Code Monkey home page Code Monkey logo

cs_elmo's Introduction

From English to Code-Switching: Transfer Learning with Strong Morphological Clues (ACL 2020)

Authors: Gustavo Aguilar and Thamar Solorio

License: MIT

This repository contains the implementations of the CS-ELMo model introduced in the paper "From English to Code-Switching: Transfer Learning with Strong Morphological Clues" at ACL 2020.

The main contribution of this model is the enhanced character n-gram module (the highlighted component from the image). Please refer to the paper for details.

Installation

We have updated the code to work with Python 3.8, PyTorch 1.6, CUDA 10.2. If you use conda, you can set up the environment as follows:

conda create -n cselmo python=3.8
conda activate cselmo
conda install pytorch==1.6 cudatoolkit=10.2 -c pytorch

Also, install the dependencies specified in the requirements.txt:

pip install -r requirements.txt

Data

This repo contains dataset files that serve as templates for the sake of the example. Please replace the files with your data. You can either add a new directory in CS_ELMo/data/your_dataset_dir or replace the content of one of the existing dataset directories. Make sure you provide the correct paths to the data split in the config file. For example, CS_ELMo/configs/lid.spaeng.exp3.3.json contains this:

    ...
    "dataset": {
        "train": "lid_calcs16_spaeng/train.txt",
        "dev": "lid_calcs16_spaeng/dev.txt",
        "test": "lid_calcs16_spaeng/test.txt"
    },

Running

There are two main stages to run this project.

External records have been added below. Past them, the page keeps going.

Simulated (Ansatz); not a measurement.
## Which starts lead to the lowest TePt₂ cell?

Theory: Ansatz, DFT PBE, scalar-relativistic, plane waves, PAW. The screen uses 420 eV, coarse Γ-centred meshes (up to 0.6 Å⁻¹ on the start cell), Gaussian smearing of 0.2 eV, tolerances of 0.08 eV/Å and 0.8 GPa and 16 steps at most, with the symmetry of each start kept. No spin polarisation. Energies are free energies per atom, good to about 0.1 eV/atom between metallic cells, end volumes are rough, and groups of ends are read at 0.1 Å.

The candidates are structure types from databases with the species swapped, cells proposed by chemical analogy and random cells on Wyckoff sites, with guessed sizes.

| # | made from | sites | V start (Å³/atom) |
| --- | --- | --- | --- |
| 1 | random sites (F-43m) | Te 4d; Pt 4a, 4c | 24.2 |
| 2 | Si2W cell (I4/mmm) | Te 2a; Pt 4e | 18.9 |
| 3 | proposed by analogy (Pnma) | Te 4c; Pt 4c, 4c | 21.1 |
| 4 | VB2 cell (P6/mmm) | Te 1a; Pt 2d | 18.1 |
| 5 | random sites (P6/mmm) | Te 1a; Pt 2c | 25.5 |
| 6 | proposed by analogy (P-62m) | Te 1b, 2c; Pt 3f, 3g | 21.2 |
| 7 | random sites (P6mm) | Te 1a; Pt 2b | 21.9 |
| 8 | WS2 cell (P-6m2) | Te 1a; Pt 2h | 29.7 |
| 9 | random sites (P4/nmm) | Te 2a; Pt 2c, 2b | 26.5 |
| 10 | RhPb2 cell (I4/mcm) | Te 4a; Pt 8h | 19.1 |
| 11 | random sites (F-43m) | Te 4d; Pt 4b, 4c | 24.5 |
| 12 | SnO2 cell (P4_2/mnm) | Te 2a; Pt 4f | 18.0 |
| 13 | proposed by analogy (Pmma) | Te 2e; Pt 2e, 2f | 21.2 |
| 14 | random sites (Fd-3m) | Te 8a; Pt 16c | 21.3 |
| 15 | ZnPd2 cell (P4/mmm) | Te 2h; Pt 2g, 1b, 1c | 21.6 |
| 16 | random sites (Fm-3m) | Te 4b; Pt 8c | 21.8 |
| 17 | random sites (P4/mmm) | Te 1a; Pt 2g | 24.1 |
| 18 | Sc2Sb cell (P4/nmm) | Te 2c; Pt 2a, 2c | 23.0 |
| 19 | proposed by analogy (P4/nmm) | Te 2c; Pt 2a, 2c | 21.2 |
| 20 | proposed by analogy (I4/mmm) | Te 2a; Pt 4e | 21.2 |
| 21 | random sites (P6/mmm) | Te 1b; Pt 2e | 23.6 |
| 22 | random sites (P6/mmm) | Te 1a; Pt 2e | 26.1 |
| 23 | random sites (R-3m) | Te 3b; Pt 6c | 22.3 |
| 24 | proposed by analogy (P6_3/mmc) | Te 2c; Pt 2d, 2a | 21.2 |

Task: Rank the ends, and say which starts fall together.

  1. Code-switching adaptation with LID
  2. Code-switching downstream fine-tuning

We use config files to specify the details for every experiment (e.g., hyper-parameters, datasets, etc.). You can use or modify any config file from the CS_ELMo/configs directory.

1. Code-switching adaptation with LID

We use multi-task learning (MTL) with the full and simplified LID label schemes. To train this model in the MTL setting, make sure the config file contains the "use_second_task" field:

"model": {
    ...
    "charngrams": {
        "use_second_task": true,
        ...
    }
}

You can train a model from pre-defined config files from this repo like this (Exp3.3 from the paper):

python src/main.py --config configs/lid.spaeng.exp3.3.json --gpu 0

The gpu argument specifies the GPU label and is optional. If gpu is not provided, the code runs on CPU.

The code saves a model checkpoint after every epoch if the model improves (either lower loss or higher metric). You will notice that a directory is created using the experiment id (e.g., CS_ELMo/checkpoints/lid.spaeng.exp3.3/). You can resume training by running the same command.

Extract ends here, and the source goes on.